Ohio vote fraud underway

Columbus Dispatch:

A small, unremarkable house on the East Side seems as anonymous as any other on its working-class street.

But as authorities investigate the rental home's current and former residents for possible voter fraud, it has become a focal point for questions about the integrity of Ohio's election system heading into the presidential election.

Some critics of Ohio's election system now question whether lax residency requirements and election laws are creating loopholes for outsiders to vote in this battleground state.

By late summer, the house at 2885 Brownlee Ave. had become headquarters for a group of 20- and 30-somethings who came to Ohio with a lofty goal: to register as many as 10,000 new voters in traditionally Democratic precincts on the East Side.

About 200,000 newly registered Ohio voters have been flagged by the secretary of state because their names, addresses, driver's-license numbers, and/or Social Security numbers don't match other state or federal records.

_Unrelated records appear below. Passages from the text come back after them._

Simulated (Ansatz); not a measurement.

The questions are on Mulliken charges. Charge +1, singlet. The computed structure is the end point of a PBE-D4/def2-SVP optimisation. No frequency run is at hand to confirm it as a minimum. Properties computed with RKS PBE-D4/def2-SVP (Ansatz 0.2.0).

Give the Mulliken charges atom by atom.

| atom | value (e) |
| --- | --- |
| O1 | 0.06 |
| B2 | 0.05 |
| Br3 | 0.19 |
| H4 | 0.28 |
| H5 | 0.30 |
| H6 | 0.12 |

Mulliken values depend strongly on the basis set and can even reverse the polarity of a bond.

Likely among them are the 12 people who have registered to vote since August using the address of the 1,175-square-foot Brownlee Avenue house.

Some of them already have voted. Others requested absentee ballots but have yet to return them to the Franklin County Board of Elections.

None of them, however, seems to have ties to Ohio -- no close relatives, no public-records trail, no obvious intention to stay in the state past the election.

Most of them grew up on the East Coast, attended colleges there and registered to vote in their home counties. It is not illegal to be registered to vote in more than one state. But it is illegal to vote in more than one or to vote in a state that is not your permanent residence.

The owner of the house also is coming under scrutiny. He has voted in Ohio even though he has lived and worked in New York since 2004.

...

"Is this the tip of the iceberg or an isolated incident? Nobody knows," Smith said. "But it doesn't look good. It doesn't pass the smell test. And it undermines the confidence in the voting system."

The inhabitants of the Brownlee Avenue house aren't talking anymore. A woman who answered the door Friday peered from behind a Halloween decoration duct-taped to the screen door and said, "No comment," before slamming and bolting the door. A visit earlier in the week drew a similar response, and attempts to contact members of the group through other means were unsuccessful as well.

But some of the residents were interviewed by a Dispatch reporter during the last week of August and explained some of their intentions for Ohio.

"A group of us came up with the idea at Oxford. It's an opportunity for a new get-out-the-vote effort," said Marc Gustafson, a 31-year-old New York City resident who is a Marshall Scholar at the University of Oxford in England.

The plan, he said, was hatched in January.

...

There is more. If the NY Times would get out of its liberal cocoon and do some reporting on vote fraud rather than pretending it is not happening, this kind of stuff would come to the attention of more people who take their lead from that paper. There have been other examples in Ohio as well as New Mexico, not to mention all the fraudulent registrations done by ACORN. Election theft is a serious matter and it appears that in every case it is Democrats who are the perps.

Props to the Dispatch for doing some real reporting on the issue.